Whispers in the Dark

It took about thirty seconds of playing Whispers in the Dark to realize this wasn’t going to be my happiest gaming experience. A first-person puzzler where you play as a camera hovering five feet off the ground in a world where the concept of diagonality (a word I invented about three seconds ago) doesn’t exist. I’m not sure why I chose this as my first XBLIG II to review. First-person games on XBLIG tended to be about as fun as when my parents forced me to have a funeral for my Chia Pet (who knew you had to water them?). However, I like both whispering and darkness. The thought never occurred to me to combine the two. That’s why you guys are the game makers and I’m the whatever the fuck you call this shit.

So the idea is that in 1974 two kids are found wearing glowing runes. Then in 1996, the sister dies but her body goes all Obi-Wan on everyone and just disappears. Then in 1997, the brother apparently speaks his last words at his own funeral before his body also blinked out of existence.

“Hey, did you hear something?” “Probably just air escaping from the body.” “It sounded like last words to me!” “Was it a Soliloquy?” “I don’t think so. The second sentence had only six syllables.” “I think you’re thinking of a haiku.”

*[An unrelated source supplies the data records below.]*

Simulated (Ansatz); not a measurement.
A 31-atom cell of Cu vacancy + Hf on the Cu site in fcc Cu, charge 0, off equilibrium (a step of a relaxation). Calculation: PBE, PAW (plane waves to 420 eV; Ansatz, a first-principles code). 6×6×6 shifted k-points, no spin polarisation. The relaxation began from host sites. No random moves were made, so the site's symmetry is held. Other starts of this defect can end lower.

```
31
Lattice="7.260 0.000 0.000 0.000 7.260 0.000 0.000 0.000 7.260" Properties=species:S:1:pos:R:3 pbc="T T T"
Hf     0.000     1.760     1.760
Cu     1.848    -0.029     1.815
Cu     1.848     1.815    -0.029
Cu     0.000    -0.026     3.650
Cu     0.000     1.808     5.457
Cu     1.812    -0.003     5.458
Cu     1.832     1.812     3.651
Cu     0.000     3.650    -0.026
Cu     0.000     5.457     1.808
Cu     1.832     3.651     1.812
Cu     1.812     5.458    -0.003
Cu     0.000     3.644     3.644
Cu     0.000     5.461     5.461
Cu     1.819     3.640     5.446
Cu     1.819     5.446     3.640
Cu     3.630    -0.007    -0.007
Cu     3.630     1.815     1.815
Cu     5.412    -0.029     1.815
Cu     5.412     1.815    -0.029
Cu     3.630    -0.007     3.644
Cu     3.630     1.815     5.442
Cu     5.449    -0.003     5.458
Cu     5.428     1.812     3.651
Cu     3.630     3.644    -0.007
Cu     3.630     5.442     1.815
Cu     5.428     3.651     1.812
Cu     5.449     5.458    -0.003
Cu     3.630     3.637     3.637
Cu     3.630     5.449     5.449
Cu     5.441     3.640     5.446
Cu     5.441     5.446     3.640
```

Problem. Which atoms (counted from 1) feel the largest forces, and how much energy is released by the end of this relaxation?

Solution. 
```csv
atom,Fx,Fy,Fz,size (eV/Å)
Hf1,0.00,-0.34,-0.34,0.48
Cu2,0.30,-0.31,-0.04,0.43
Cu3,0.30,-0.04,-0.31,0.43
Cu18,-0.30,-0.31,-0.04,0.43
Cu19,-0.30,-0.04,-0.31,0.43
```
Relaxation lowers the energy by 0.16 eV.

Wait, was he dead before the funeral? Or was it his sister’s funeral? Why would they have it a year after she died? Did she die on December 31, 1996 and get buried a couple of days later? Wait, if she disappeared, why would there be a funeral? So it must be his funeral. Where he apparently spoke his last words at. Was he being executed? Was he euthanizing himself? Is this a metaphorical funeral? Like that time when I attempted to beer-batter Lucky Charms and Brian told me “Whatever. It’s your funeral, Cathy.” You see, people don’t typically speak at their own funeral. That’s the beauty of funerals. The corpse has to actually yield the conversation to other people, and in exchange for that people pretend like they didn’t hate them.

Anyway, he disappears too (I hope the attending priest was quick-witted enough to yell TA DAH!) and wakes up in what I, based on the gameplay, can only imagine is Hell. Whispers in the Dark is *terrible* to actually play. It’s the movement. It’s so laggy and sluggish that I can only imagine the game is being streamed to my Xbox via telegraph. I don’t understand how this happened, considering that the graphics are so ugly that star-nosed moles would be able to talk shit on them if they would get with the times and upgrade their relic Xbox 360s.

“Hey fuck you Indie Gamer Chick! You’re just jealous that we’ve only bricked one of our 360s so far!”

It’s a real shame too. As a proof of concept, Whispers in the Dark isn’t bad. The idea is you solve puzzles by collecting runes and combining two of them to cast spells. Hey Doodle God, see, this is a video game. I mean, wait, don’t see. I’ll find a better example. But seriously, there’s an idea in here that seems fun and refreshing. There’s no combat, though stationary robots that apparently lack peripheral vision occasionally show up to audition for the role of “most useless security robots this side of Volume.” And there’s a large number of combinations you can use to cast spells to solve puzzles with them. But, not all combinations actually cast something, which only serves to contribute to the “unfinished proof of concept” issue. But hey, unfinished, under-polished digital-trainwrecks. Oh XBLIG, it’s like you never left.

“Holy fuck, she wasn’t kidding.”

I never did get resolution for the story. The further I played into Whispers in the Darkness, the worst the lag became, to the point that the game was nearly unplayable and I quit about an hour in. So yea, it’s pretty awful. But, it’s actually free. In fact, a lot of XBLIG II launch games are. As bad as this is, I’m going to stress once again to those behind this game and any free games out there: your time is worth money. Throw a buck on your games and use the revenue for better developer tools or game programming lessons, or just have fun with it. But put something on it. Hell, if people like me are going to be saying your game sucks either way, you might as well be getting paid for it.

Whispers in the Darkness was developed by Voszcura
Free to play off Xbox One & Windows 10 Marketplace. Not sure why Xbox.com doesn’t have XBLIG II games yet.

About Indie Gamer Chick
Indie game reviews and editorials.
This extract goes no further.